As you can see, the first data cell in each table row is set to display {{ item.endDateFormatted }}. The code doesn't have any other logic for that cell, so we can be sure that's the field being used every time.

Let me know if you have any questions.

ERosendo avatar Jun 24 '25 04:06 ERosendo

Hm, can you look at entry 29 from this case? It has a different value for the first column's date and the date entered that's displayed at the end of the third column? If that holds up, I'm convinced!

mlissner avatar Jun 24 '25 04:06 mlissner

It has a different value for the first column's date and the date entered that's displayed at the end of the third column?

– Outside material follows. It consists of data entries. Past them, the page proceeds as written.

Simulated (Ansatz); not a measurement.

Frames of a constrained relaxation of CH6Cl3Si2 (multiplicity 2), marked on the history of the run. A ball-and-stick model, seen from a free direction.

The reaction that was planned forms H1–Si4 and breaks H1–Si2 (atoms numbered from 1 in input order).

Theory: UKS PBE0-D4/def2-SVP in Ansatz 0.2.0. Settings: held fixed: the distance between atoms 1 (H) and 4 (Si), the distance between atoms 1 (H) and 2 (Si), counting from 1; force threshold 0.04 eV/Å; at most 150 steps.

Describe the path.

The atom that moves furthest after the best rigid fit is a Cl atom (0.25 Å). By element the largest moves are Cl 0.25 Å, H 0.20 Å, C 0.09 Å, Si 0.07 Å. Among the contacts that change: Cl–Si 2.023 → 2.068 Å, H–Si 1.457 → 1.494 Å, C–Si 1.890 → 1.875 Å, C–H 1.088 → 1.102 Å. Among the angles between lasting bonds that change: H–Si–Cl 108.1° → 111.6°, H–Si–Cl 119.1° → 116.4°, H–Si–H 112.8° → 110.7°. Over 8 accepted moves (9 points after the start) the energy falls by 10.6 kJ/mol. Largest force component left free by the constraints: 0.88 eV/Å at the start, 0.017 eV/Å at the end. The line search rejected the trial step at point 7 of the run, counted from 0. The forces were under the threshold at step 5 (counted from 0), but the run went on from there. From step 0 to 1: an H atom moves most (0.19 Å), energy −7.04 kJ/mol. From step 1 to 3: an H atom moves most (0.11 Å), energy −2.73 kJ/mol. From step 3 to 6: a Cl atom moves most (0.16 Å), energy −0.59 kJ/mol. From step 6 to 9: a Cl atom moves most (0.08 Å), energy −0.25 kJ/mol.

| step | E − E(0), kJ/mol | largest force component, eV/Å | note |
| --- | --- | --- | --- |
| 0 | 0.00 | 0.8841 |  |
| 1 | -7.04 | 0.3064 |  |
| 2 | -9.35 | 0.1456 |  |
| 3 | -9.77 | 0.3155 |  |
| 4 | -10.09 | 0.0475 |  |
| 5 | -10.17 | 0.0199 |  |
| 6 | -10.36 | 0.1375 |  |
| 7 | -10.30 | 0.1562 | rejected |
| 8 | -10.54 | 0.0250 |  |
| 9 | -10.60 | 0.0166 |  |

@mlissner You're totally right about the discrepancy in entry 29! 🤦

I went ahead and purchased the document. It looks like the date on the header matches the endDateFormatted, and the last page of the document also shows March 28. I've attached a screenshot of the document for reference.

Image

ERosendo avatar Jun 24 '25 05:06 ERosendo

So we agree that endDateFormatted is the date filed, not the date entered? If so, sounds like we can't get the date entered in some cases, right?

mlissner avatar Jun 24 '25 05:06 mlissner

So we agree that endDateFormatted is the date filed, not the date entered?

Yes, that sounds about right.

If so, sounds like we can't get the date entered in some cases, right?

That's correct. So far, we've identified two cases where the date entered isn't included in the docket entry description. There's no obvious pattern yet.

ERosendo avatar Jun 24 '25 06:06 ERosendo

So seems like wet just need to make sure the system works without that data always being available?

mlissner avatar Jun 24 '25 13:06 mlissner

So seems like wet just need to make sure the system works without that data always being available?

@mlissner I ran some experiments and tweaked the Juriscraper code to assign None to the date when parsing isn't possible. Here's the change:

            datetime_str = self._get_value(datetime_entered_regex, docket_text)
-           assert datetime_str != "", (
-               "Docket entry's Entered: date should not be null"
-           )
-           de["date_entered"] = convert_date_string(
-               datetime_str, datetime=True
-           )
+           de["date_entered"] = (
+              convert_date_string(datetime_str, datetime=True)
+              if datetime_str
+              else None
+           )

            # Unfortunately, the server expects a `date_filed`,
            # which we don't have, and probably can't get (it's in the
            # NDA though). Although the server also doesn't know that
            # other parsers send it `date_entered` in lieu of
            # `date_filed`, without being so explicit about it. Ugh!
            de["date_filed"] = de["date_entered"]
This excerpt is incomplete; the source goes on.